The main argument in favor of the h-index is that it predicts academic productivity. What’s the h-index?

A scientist has index h if h of his/her Np papers have at least h citations each, and the other (Np − h) papers have no more than h citations each.

Google scholar includes books and anything else it crawls. So if someone has an h-index of 18, that means that they’ve ‘published’ 18 pieces with at least 18 citations.

What does the h-index do, exactly? It supposedly predicts both Np (the number of papers that a scholar is likely to publish over my career) and Nc (the number of citations a scholar will likely accrue). Or, at least, it does so better than alternative measures, such as a total count of publications, the mean number of citations, or various other ways of manipulating publication and citation data.

Thus, armed with h-indexes and other predictive measures, the field can objectively rank individuals and departments. Meanwhile, departments themselves can “field” better international-relations and political-science “teams.”

JM

The University of Chicago Plays a Pokéball

But how, exactly? Despite Dan’s best efforts, we have yet to convince either the American Political Science Association (APSA) or the International Studies Association (ISA) to transform themselves into Pokémon-style tournaments in which departments battle it out for ultimate dominance based on Google Scholar statistics, type, and abilities of their members.

createcard

Nexon is a Mid-Tier Pokémon

And herein lies the basic difference between, on the one hand, academia, and, on the other hand, competitive sports and other games. The constitutive rules of the latter serve to sort winners from losers (note exception that proves the rule). In academia, the terminology of sports and games operates, at best, as metaphor.
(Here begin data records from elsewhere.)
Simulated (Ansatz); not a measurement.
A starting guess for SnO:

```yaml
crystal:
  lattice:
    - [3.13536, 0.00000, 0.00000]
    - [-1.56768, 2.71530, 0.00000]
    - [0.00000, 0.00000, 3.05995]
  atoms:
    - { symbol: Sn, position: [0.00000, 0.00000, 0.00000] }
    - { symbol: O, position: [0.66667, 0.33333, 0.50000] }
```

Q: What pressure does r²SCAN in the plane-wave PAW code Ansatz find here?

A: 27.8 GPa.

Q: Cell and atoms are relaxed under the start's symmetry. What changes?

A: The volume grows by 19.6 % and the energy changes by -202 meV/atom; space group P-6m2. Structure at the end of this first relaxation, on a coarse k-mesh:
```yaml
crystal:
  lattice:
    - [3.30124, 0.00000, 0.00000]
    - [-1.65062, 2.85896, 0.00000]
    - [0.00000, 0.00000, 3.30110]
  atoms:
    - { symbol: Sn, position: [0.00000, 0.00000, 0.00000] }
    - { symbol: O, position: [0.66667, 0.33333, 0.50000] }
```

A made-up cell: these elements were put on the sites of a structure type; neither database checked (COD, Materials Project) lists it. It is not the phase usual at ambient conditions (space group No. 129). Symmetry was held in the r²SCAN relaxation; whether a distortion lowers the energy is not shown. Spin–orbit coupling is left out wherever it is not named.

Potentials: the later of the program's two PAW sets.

Let’s return to the analogy with sabermetrics. Baseball, after all, is actually a game. It has pretty clearly defined rules and a formal organization tasked with upholding those rules. The net result: when one steps into a ballpark or puts on a pair of cleats and picks up a bat and ball, there exists little ambiguity about the point of the exercise. Playing baseball means to try to score more points than one’s opponents. This leads to winning the game. Such certainty about constitutive rules makes it possible to ask questions about which activities make the most contribution to that end. The rules define acceptable contributions, such as hitting the ball in such a way that fielders cannot catch it.  We can both quantify those rules and  also relate to the ultimate outcome: scoring sufficient runs to win the game.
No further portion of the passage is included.